By David Hargreaves
A milk price for farmers of in excess of $6 per kilogram of milk solids this season is now seen as possible after a big leap in global dairy prices overnight.
In the latest GlobalDairyTrade auction, overall prices as measured by the GDT Index surged 11.4%.
However, the key Whole Milk Powder price did even better, rocketing 19.8% to an average US3,317 per metric tonne. That's the highest price since July 2014.
On September 21 Fonterra increased its 2016/17 forecast Farmgate Milk Price by 50 cents to $5.25 per kgMS on the back of the recent global price gains. When combined with the forecast earnings per share range for the 2017 financial year of 50c to 60c, the total payout available to farmers in the current season is forecast to be $5.75 to $5.85 before retentions. See here for the full dairy payout history.

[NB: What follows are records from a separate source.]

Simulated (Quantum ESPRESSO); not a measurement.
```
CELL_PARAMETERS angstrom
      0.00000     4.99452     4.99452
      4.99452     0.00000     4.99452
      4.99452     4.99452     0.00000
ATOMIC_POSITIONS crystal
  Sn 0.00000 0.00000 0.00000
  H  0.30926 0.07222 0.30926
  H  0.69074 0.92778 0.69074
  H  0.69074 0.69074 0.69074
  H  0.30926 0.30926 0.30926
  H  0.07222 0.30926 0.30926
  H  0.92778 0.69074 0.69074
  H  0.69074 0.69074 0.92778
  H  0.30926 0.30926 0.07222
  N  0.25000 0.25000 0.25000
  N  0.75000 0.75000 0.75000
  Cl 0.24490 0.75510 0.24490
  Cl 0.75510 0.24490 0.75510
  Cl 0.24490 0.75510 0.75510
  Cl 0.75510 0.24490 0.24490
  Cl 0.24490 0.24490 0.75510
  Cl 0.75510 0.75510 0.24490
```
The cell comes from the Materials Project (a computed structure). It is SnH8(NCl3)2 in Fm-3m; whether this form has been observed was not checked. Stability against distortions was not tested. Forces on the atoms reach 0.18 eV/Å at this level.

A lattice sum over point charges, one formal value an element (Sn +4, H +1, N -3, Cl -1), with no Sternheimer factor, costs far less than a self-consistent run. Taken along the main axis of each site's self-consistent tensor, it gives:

While a milk price possibly in excess of $6 this year would hardly be a return to the halcyon days of a few years ago for farmers (the price was $8.40 in 2014), it would be a big relief after two poor seasons of payouts - below breakeven for many.
And it is worth considering where we have come from. Fonterra's opening pick for a milk price this year was only $4.25. This was boosted to $4.75 only as fairly recently as August 25 and was then lifted again in September.
ASB economists, who not so long ago were out alone on a very long limb with a prediction of a milk price of $6, now see a "growing risk" that the actual price will surpass "our already bullish forecast" this season.
"At this juncture, we point out that prices have lifted earlier and higher than we anticipated," senior rural economist Nathan Penny said. "As a result, if NZ production is indeed as weak as we now anticipate, then prices are likely to stabilise at current levels, if not lift further. In this respect, we see an increasing probability that this season’s milk price lifts above our current $6.00/kg forecast."
BNZ economists have now matched the ASB pick, with their own $6 forecast, up from $5.30.
AgriHQ analysts said dairy markets had "reacted sharply" to tightening milk supply in New Zealand.
Last week Fonterra announced it had reduced its milk production forecast for its NZ collections. It now expects to collect 1,460 million kg of milksolids (MS) in the 2016-17 season - 6.8% below the volume collected last season.
The reduction in milk collections prompted the company to offer less product for sale on the GDT platform. The volume of WMP available was revised down by 4.9% against forecast for the November 1 event. This left 14,600t of WMP available for bidders across the six delivery periods - 18% less than offered at the previous auction and also 18% less than was on offer in early November last year.
"The lift in dairy commodity prices will be welcomed by NZ farmers who continue to battle with low returns. The cash flow of most NZ farmers will have deteriorated further in recent months as farm expenses typically exceed income levels during the spring period," the analysts said.
"This positive GDT result will put upward pressure on milk price forecasts."
ANZ senior economist Philip Borkin noted that short-dated contract, particularly for WMP, rose sharply, "so there does appear to be an element of buyers scrambling to meet near-term demand against a backdrop of reduced local supply".
"But even so, forward curves have been marked higher in general too.
"The key question now is whether or not gains can be maintained, especially with the possibility of warmer temperatures seeing improved North Island pasture growth.
"Even so, farmers will no doubt welcome the move and it certainly suggests upside risks to milk price forecasts, perhaps into the low NZ$6 mark (per kg MS)."
Westpac economists raised their forecast milk price to $5.80 from $5.30. Westpac senior economist Anne Boniface said after several auctions when prices remained broadly stable, markets seemed to have reacted strongly to Fonterra’s revised production estimates for the 2016/17 season.
"In particular, Chinese bidders were notably more active in the latest auction, crowding out buyers from other regions. This suggests a genuine concern about being left short of stock is helping drive prices higher."